Register Rock, a 100-foot cliff 3 miles south of Guernsey, Wyo., is a Quick Stop off Interstate 25 and U.S. 26, marking the first wagon train stop west of Fort Laramie on the Oregon Trail. Hundreds of names were inscribed here by pioneers moving west over the trail between 1840 and 1860.During a single six months in 1850, as California's Gold Rush converted the Oregon Trail into a veritable wagoneers' freeway, more than 10,000 wagons and perhaps as many as 50,000 overlanders passed this way.

The 5- to 6-foot-deep ruts of their wagon wheels - and the footprints of those who walked beside them - are still plainly visible 2 miles north of Register Rock at the Oregon Trail Ruts State Historic Site, which also provides a self-guided explanatory tour of some of the most fascinating landmarks of America's pioneering past.

Independence Rock, inscribed with more than 5,000 names, is a towering, 193-foot-high landmark of feldspar and mica that spreads over 27 acres some 50 miles west of Casper, Wyo., off I-25 and State Route 220.

Independence Rock's inscriptions are far older than those of Register Rock. Many were inscribed by the region's earliest explorers and hunters, among them some of the West's first fur trappers. In fact, it was a trapping party headed by one of the West's premier trappers, William Sublette, that on July 4, 1830, named the rock for the celebration day.

Towering Courthouse Rock, off I-80 and U.S. 385/26 4 miles south of Bridgeport, Neb., via State Route 88, marked the end of the prairies and far harder westward going for Oregon Trail emigrants. Hundreds carved their names, hometowns and destinations on the chalklike rock.

But of all writing rocks, perhaps the most historic is the massive, 200-foot-high mesa of sandstone at El Morro National Monument, 40 miles southwest of Grants, N.M., off I-40.

El Morro ("morro" means headland or bluff) preserves among its hundreds of historic inscriptions remarkably legible graffiti made in 1605, two years before the founding of Jamestown and 15 years before the Pilgrims landed on Plymouth Rock.

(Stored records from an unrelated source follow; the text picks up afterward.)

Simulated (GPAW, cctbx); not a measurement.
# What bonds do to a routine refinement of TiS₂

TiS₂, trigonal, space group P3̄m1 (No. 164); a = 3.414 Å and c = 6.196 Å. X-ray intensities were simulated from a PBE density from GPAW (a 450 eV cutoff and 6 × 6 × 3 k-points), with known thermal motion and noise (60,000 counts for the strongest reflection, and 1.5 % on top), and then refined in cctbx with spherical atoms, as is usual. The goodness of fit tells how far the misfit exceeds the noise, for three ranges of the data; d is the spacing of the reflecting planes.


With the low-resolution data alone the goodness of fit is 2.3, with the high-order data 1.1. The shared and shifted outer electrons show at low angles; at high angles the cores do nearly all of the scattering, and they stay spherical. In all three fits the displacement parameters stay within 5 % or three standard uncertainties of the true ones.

That year the Spanish governor, whose forces had explored a vast region from Kansas to the Gulf of California and had newly subdued the Indians of New Mexico, painstakingly inscribed this message (in Spanish):

"Passed by here the Adelantado Don Juan de Onate, from the discovery of the Sea of the South, the 16th of April of 1605." The "Sea of the South" was the Gulf of California.

But conquistador Onate was far from the first to record his passage on El Morro's Inscription Rock. Hundreds of Indian petroglyphs dating back centuries adorn the landmark's summit.

And among the most interesting El Morro inscription is that of Lt. Edward F. Beale who, in 1857, led west the U.S. Army's first contingent of 25 military camels.

The monument's excellent visitor center interprets many of El Morro's inscriptions, provides visitors with a historic perspective of the inscribers, and a self-guided trail map lets you view close-up graffiti left by ancient Indians, priests, surveyors, military expeditions, pioneers and later travelers. A 17-page booklet, "El Morro Trails" (50 cents), deciphers many of the mesa's inscriptions and explains each marked stop along the monument's trails.

The half-mile Inscription Trail (30 to 40 minutes) passes the signatured base of the landmark and takes you to El Morro's historic watering hole as well as to ancient Indian petroglyphs. The 11/2-mile Mesa Top Trail - 11/2-2 hours, and steep and strenuous in places - leads you past hundreds of inscriptions and, finally, to the great mesa's summit and the well-preserved ruins of a 13th-century Zuni Indian village.

El Morro National Monument is open daily, Memorial Day to Labor Day, from 8 a.m. to 7 p.m.; from 8 a.m. to 5 p.m. the rest of the year. Admission is $1 per person, a maximum $3 per car.

GETTING THERE. Leave I-40 just south of Grants, N.M., at the State Route 53 exit (Exit 81). Drive south and west 41 miles on Route 53 to the hamlet of El Morro. The national monument is just west of town, on your left.